Cainophile - Change Data Capture for Postgres using Elixir

I recently announced my work on Cainophile, and it was suggested I post it here for further dissemination and feedback. Cainophile is a library to assist you in building change data capture systems with Postgres and Elixir. I also have released a separate library for decoding the logical Postgres replication log directly in case that is helpful. You can find full details on the announcement.

Announcment
GitHub

10 Likes

Looks really useful and is something I’ve been wanting to do with Postgres in Elixir for a while.

Does using :temporary as the replication slot mean that only new changes will be received by the subscriber and it won’t receive any historical changes when restarted? For a use case I have in mind this is the behaviour I want whereby the subscriber only receives the changes made while its running.

Glad to hear that it might be useful! Honestly I have not attempted a full sync with it, I’m not sure how that would work but presumably if you kept all of you WAL logs around and postgres has access to them, you could request the initial WAL position and go from there. As far as temporary, it really just refers to if you want a persistent slot or not. Persistent slots keep track of what has been acknowledged by the subscriber, and survive across connections. For production use cases, persistent slots are probably the best option, as you can be sure that you’re not missing out on changes due to network issues/subscriber failure. However, if you have a replication slot hanging around and not being acknowledged, I believe it will eventually fill up and cause problems.

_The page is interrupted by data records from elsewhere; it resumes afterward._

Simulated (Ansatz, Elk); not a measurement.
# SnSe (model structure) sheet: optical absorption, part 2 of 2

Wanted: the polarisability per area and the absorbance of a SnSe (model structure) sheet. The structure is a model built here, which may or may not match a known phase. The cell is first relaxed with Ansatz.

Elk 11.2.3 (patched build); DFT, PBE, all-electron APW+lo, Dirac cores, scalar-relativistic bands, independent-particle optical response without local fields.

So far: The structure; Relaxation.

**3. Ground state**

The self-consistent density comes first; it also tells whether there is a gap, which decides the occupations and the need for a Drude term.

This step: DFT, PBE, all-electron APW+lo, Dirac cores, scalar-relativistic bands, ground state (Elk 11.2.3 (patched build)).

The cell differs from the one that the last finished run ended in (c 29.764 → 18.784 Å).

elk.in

Temporary slots just create an ephemeral replication slot that goes away when the subscriber disconnects. This is useful for testing or quick trials as it doesn’t keep garbage around. If you want to try this on a production database for example (after staging!), you could start with temporary to minimize the impact.

As far as what you’re trying to do, it sounds like temporary or named slots would work. What you’ll want to do is specify {0,0} for the wal position (it defaults to this), which means “let postgres decide what to send me”. In the case of temporary slots, you will just receive what is new with {0,0}, as there will be no previously acknowledged wal position that Postgres will try to send. With a named slot, it seems that postgres will start sending you info from where you left off.

Thanks for the reply. Useful to know that {0, 0} for temporary means to receive only new data.

Hey @bbhoss, I’m not sure if you’re still working on this, but I’ve been looking into this library with interest lately. Two things stand out to me:

  1. I’d like to find the right way to allow my application code to decide when to confirm a message. Right now, when a transaction commits, Cainophile sends the message off to any subscribers, and then confirms. If those subscribers however crash or are unable to do anything useful with that value, it is lost. User space confirmation would be key to avoid data loss.

  2. I see you had to implement postgres binary value decoding. I’m surprised there wasn’t something in epgsql or postgrex that you could reuse there. In particular I’m concerned about extensibility over time with custom types. Is there something about the values sent by Postgres that are a different binary format from what epgsql and postgrex deal with today?

This is something I’m wondering about as well. It would be nice to be able to decode directly to erlang/elixir types (especially integers, booleans).

I slapped together a library that borrows the Supbase realtime / Cainophile code. The main change I made was add a process to accept the changes so that you can act on the data right in Elixir (and send off wherever you like).

One of the todos is to address the type decoding if that’s even possible (and it would be nice to have an adapter approach so that you can specify the type you want). Another is to swap out epgsql now that Postgrex has native replication.